I love to garden and I love plants, and God often talks to
me through those places. I was cleaning up some of my house plants yesterday – I’ve
been slowly beginning to take some of them outside – the weather is still
chilly here at night and even on some days, so I’ve been taking them out later
than I usually do. But yesterday seemed a good day to take my geranium outside and
to plant a miniature rose I had on my window sill that really needs the fresh
air to thrive. When I take the plants inside in the winter, there is always a
bit of a crunch on the window sills for space. One of the things I lost during
the time when I was found - the time when I was born again – were many of my
house plants. During those darkest hours before the dawn of Christ in my life I
had been living in a place where the heat had been shut off. It was deep
midwinter, and the building was old and drafty. I was miserably cold, but I could bundle up in
layers and survive. The plants didn’t do as well. The ones that did survive the
freezing cold, didn’t survive the next two years of moving three times. Each
time I moved I lost more plants until I moved into my current apartment and I
was almost down to nothing. But God restores all things above and beyond what
we have lost – this is true in every area, and He did it with the plants, too.
I visited a green house when I was at a conference on a college campus, and
when I asked if I could have some of the pieces of some cutttings they were throwing
away, the woman who worked there gave me cuttings of almost everything in the
place and some full plants. That was another amazing way that God showed me how He shows up when we
do things His way. In the past I would have just taken the cuttings - they were throwing them away, right? But
because I was polite and respectful and asked instead of just taking, I was
blessed above and beyond what I could have taken on my own.
One of those plants was a type of cactus, and it had been thriving for several years, but this past winter, something happened at some point and it shriveled up to very hard, dry stalks where it had once been succulent and green. I decided to clean it out of its pot yesterday, but when I tried to pull it out by the roots, they were deep in the soil. It was definitely dead, there was no life in the plant at all, but the roots had grown so deep and strong that they were still hanging onto everything they could under the earth. I realized then that this is what God has been doing in my life lately – He’s been helping me see where things are dead and gone and where they need to be taken out so that new life can grow. Just as those roots hung on, there are things that have been hanging on or that I have been hanging onto that need to go before the new things He's planted can grow.
It gets confusing sometimes because there are things that
have been good things to have that now aren’t good for me any more. People who
have changed, or I have changed, or something has been lost in the connection. Memories,
love letters, old clothing. Things that seem to have no negative impact, but
that are taking up space that needs to be free to be filled with something new.
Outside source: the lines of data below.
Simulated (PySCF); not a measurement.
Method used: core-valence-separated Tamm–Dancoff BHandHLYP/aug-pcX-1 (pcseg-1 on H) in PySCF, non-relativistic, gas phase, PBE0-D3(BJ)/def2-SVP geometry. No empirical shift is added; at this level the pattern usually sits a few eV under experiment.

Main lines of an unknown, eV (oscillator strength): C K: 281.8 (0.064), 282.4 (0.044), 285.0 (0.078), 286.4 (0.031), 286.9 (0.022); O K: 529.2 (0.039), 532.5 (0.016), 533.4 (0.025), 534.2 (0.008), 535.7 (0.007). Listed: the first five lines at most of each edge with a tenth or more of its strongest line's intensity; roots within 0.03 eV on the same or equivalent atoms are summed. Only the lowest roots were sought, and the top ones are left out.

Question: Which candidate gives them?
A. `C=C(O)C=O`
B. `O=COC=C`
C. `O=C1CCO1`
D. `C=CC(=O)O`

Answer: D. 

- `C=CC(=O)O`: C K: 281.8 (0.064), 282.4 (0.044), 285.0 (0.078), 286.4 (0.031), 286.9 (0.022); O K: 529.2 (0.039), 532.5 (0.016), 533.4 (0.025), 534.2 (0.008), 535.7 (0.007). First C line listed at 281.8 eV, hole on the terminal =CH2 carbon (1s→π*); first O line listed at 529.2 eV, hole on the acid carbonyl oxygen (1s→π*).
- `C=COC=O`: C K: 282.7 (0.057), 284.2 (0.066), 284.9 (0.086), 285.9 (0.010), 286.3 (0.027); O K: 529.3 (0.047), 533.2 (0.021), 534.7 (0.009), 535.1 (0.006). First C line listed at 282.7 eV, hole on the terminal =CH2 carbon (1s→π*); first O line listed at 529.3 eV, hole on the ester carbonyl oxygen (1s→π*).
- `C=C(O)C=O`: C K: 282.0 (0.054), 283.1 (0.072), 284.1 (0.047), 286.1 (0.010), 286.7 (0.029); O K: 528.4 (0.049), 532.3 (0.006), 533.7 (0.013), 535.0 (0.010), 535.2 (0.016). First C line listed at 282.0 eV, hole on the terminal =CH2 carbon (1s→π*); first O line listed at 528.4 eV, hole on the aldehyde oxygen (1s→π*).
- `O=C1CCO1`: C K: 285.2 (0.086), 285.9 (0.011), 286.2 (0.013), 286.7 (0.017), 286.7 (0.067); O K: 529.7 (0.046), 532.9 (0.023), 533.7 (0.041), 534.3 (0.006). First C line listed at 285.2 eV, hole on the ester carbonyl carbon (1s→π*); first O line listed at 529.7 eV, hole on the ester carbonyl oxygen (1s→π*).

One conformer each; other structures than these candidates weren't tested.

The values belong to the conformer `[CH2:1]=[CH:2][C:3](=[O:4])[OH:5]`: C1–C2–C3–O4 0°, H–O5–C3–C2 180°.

The process is intense and healing as it unfolds over time. A few months ago I
deleted all of the emails from the relationship I was in during the two years
before I was born again. I had already recycled most of the gifts I’d been
given – I didn’t want to throw them away, so I gave them to friends or donated
them – but the emails I’d been saving, I don’t know why, for the same reason I
had been saving love letters from years ago I guess. A memory of something that
had once been beautiful, “It seems such a shame, we start out so kind but end
so heartlessly,” as the Joni Mitchell song goes. I tore up the old love
letters, not angrily or in any way with a feeling of wanting to burn them and destroy them the way we do when we are still angry or hurt, I just
tore them up to keep the words private before I thew them away. And then I went
to the emails, and in a moment they were gone. I felt such a relief, such a
weight was taken off. I didn’t realize that I’d been carrying the pain of the
heartless ends of those relationships when I thought I had been carrying the kindness
and the love. One of those plants was a type of cactus, and it had been thriving for several years, but this past winter, something happened at some point and it shriveled up to very hard, dry stalks where it had once been succulent and green. I decided to clean it out of its pot yesterday, but when I tried to pull it out by the roots, they were deep in the soil. It was definitely dead, there was no life in the plant at all, but the roots had grown so deep and strong that they were still hanging onto everything they could under the earth. I realized then that this is what God has been doing in my life lately – He’s been helping me see where things are dead and gone and where they need to be taken out so that new life can grow. Just as those roots hung on, there are things that have been hanging on or that I have been hanging onto that need to go before the new things He's planted can grow.
Last night when I was making dinner, a thought came to me that was another amazing God moment. I was singing that Joni Mitchell song, and out of nowhere I had the thought that I didn’t regret any of my old relationships, or anything in my past. After I was born again, I spent the first year at the altar of the church I started attending, weeping with remorse for the life that I’d lived and the mistakes I’d made, so desperately sorry that I had made such a mess of things and that I'd wasted so much time and so many gifts and resources that God had given me, so desperately sorry that I had wasted His love and His time. There was one day when I was talking to Him and saying how sorry I was, and He answered, “About what?” And I said, oh, come on, you know exactly what I’m talking about, and I started to list all of the things, and He replied, “I forgot about that, remember?” One of His promises is that when we come to Him with a heart of repentance, He forgives us and gives us a new life, and He also washes our sins away and forgets them (Micah 7:18-19). He takes our transgressions as far away as the east is from the west (Psalm 103:10-12). Once He forgives us, they’re gone, and that forgiveness happens immediately, the moment we turn to Him. But even knowing that intellectually, I didn’t take it in fully, into my spirit and heart and soul. Those things from the past were still in my mind, as reminders every day, those roots had grown so deep they were choking the new life and growth.
Little by little, over time, God has been weeding in the garden and cleaning up the dead roots hidden underground. It’s not that I want to go back and live that old life again, but I have no regrets. I am able to allow those things and those people to just be what they were, and to know that they are not that same thing now, just as I am not the same now. I am also finally fully able to forgive – myself and those people and those situations. I’m able to let them go.
If there’s something in your past that you’ve been hanging
onto, I encourage you to let it go. Let God wash it in the River of
Forgetfulness. It could be something that seems small and even could be something
that was a positive thing. But it’s past and it’s gone and it’s time to move
forward, into the new place of life that God has for you.
Blessings,Jannie Susan
What you have shared is very valuable and helpful. All the information you have shared gives me more insights on this. Thank you for sharing. Keep it up! Would like to see more updates from you soon.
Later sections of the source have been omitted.